When I was a kid, everyone wanted the Crayola 64-pack with the built-in sharpener, even though the school supply list only required us to have eight crayons.

Not just blue and green but cornflower, sea green and aquamarine. Not just red, orange and yellow but mahogany, magenta, salmon and goldenrod.  Bittersweet, burnt sienna, periwinkle.

That 64-pack was a beautiful array of possibilities.

***

“Remember the Titans” shares the true story of the TC Williams High School football team, which was integrated in 1971. In one scene, Coach Herman Boone takes his players to Gettysburg.

“Fifty thousand men died right here on this field, fighting the same fight that we are still fighting among ourselves today. This green field right here, painted red, bubblin’ with the blood of young boys… Listen to their souls… Hatred destroyed my family. You listen, and you take a lesson from the dead. If we don’t come together right now on this hallowed ground, we too will be destroyed, just like they were.”
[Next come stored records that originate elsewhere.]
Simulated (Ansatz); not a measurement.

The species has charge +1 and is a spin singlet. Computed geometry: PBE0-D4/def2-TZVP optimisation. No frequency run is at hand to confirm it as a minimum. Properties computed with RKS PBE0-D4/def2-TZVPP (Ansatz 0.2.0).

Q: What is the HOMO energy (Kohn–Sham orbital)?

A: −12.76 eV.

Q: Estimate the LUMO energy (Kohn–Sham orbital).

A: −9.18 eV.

We’ve come a long way, but we’re still fighting the same fight.

I watched the Selma 50th Anniversary ceremony over the weekend and was saddened by the images I saw from our history, but inspired by the words of Rep. John Lewis, who was brutally beaten on that Bloody Sunday in Selma.

“We must use this moment to recommit ourselves to do all we can to finish the work. There’s still work left to be done…

“We come to Selma to be renewed. We come to Selma to be inspired. We come to be reminded that we must do the work that justice and equality calls us to do.”

There is still work to be done.

Just this week, the University of Oklahoma closed one of its fraternities after a video emerged of the chapter’s members engaging in a racist chant.

How and why is this still happening? Angered and disgusted, I remembered Rep. Lewis.

There is still work to be done.

“A just-released Census Bureau report shows that by 2044, whites will no longer comprise a racial majority in the United States,” wrote William Frey in a Los Angeles Times op-ed recently. “By then, the nation will be made up of a kaleidoscope of racial groups, including Latinos, blacks, Asians, Native Americans and multiracial Americans.”

How beautiful — a kaleidoscope of Americans.

“This ‘no racial’ majority scenario, even three decades away, provokes fear in some white Americans: fear of change, of losing privileged status or of unwanted people coming into their communities. But it is a change that should be welcomed.”

I agree. I grew up in a Christian family and church that taught me God created all of us and loves each one of us. From a truly Christian perspective, racism doesn’t make sense to me.

“God is no respecter of persons: But in every nation he that feareth him, and worketh righteousness, is accepted with him” (Acts 10:34-35).

“A new commandment I give unto you, That ye love one another; as I have loved you, that ye also love one another” (John 13:34).

What makes even less sense to me are the people who profess to believe the same as me but their words and actions speak otherwise.

“This people draweth nigh unto me with their mouth, and honoureth me with their lips; but their heart is far from me” (Matthew 15:8).

Regardless of your religious beliefs, racism is also a moral issue.

In “Long Walk to Freedom,” Nelson Mandela wrote: “No one is born hating another person because of the colour of his skin… People must learn to hate, and if they can learn to hate, they can be taught to love, for love comes more naturally to the human heart than its opposite.”

Rep. Lewis concluded his remarks in Selma by saying, “We are one people, one family, the human family.”

Each one of us is a beautiful part of the kaleidoscope. The cornflower, the sea green, the aquamarine. The mahogany, magenta and goldenrod.

***

Interestingly, Crayola now sells the Ultimate Crayon Case with 152 colors. They’ve added things like mountain meadow, pacific blue, royal purple, wild strawberry, scarlet and sunglow.

With more color brings more beauty.

Maya Angelou said: “It is time for parents to teach young people early on that in diversity there is beauty and there is strength.”

I couldn’t agree more. Teach them young. Teach them old. Teach them all.

There is still work to be done.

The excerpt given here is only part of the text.